- Be crystal clear on what success looks like. Does your team member know where the finish line is? For example, if your team member is responsible for hiring talent, how do you measure their success? Is it 5 new hires or 10? Do you need these new hires now or by end of the year? Be specific and identify the finish line for your team member so they know when they are successful, when they need to sprint, and when they need to keep pace. And keep in mind, it’s not only about results but also how we get them. Clarify for your team member the RIGHT behaviors that drive results. If collaboration with internal leaders is important, tell them and clarify what “collaboration” looks like. Don’t assume that they know. Set clear expectations for success.
- Give frequent and targeted feedback. How frequently do you have feedback discussions with your team member? When you give feedback, what do you focus on? Establish a weekly cadence for giving feedback. Keep the conversation focused on results and critical behaviors. Are they on track with their goals? If no, what are they doing to close the gaps and how can you help them? Ask them to assess their performance and then give them feedback on what you have observed. Together, identify ways for them to improve their performance. Don’t let your feedback discussions be sidetracked with “noise”, AKA, things that don’t drive success. By providing targeted and weekly feedback, you help your team member zero in on what is most important and provide them steps to improve, while also holding them accountable. For help on giving feedback, check out Giving Feedback: 5 Rules for Being a Positive Influence on Performance.

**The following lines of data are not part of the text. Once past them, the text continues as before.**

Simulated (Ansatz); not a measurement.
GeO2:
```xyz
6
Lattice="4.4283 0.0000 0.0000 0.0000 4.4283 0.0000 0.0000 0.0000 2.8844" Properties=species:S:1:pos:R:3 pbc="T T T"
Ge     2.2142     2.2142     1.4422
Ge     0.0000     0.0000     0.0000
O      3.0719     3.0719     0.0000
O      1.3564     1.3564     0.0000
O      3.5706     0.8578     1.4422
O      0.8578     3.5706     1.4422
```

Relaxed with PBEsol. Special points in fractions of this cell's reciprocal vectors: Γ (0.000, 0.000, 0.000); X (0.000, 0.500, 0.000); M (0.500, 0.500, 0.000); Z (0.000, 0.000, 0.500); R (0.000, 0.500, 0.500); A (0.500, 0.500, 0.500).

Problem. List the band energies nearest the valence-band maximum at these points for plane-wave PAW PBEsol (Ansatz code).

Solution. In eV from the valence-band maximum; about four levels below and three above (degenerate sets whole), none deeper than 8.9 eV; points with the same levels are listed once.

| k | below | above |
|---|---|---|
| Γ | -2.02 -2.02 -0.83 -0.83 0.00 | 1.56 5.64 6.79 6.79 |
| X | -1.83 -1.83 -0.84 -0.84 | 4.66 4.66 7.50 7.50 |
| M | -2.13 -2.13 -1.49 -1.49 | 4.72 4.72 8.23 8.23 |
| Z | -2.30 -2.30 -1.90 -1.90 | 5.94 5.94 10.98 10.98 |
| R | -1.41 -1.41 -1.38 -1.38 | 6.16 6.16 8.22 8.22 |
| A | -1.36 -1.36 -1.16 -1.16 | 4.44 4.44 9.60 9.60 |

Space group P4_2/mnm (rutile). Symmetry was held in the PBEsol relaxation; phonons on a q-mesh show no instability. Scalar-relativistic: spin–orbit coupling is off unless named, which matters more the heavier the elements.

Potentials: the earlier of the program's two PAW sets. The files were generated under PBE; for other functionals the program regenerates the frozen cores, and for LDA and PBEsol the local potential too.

- Tap into their strengths. Imagine that you have a team member who is detail-oriented, super analytical and logical. They ALWAYS get the numbers right and seem happy to immerse themselves in a spreadsheet for hours. Would you put them in charge of leading a brainstorming session on re-branding? Probably not. We all bring a unique set of strengths to the workplace. Observe your team member for a few days. Identify what they do well. Then, evaluate what they are working on. What work aligns with their strengths and what work does not? Consider re-assigning work outside of their wheelhouse to someone else.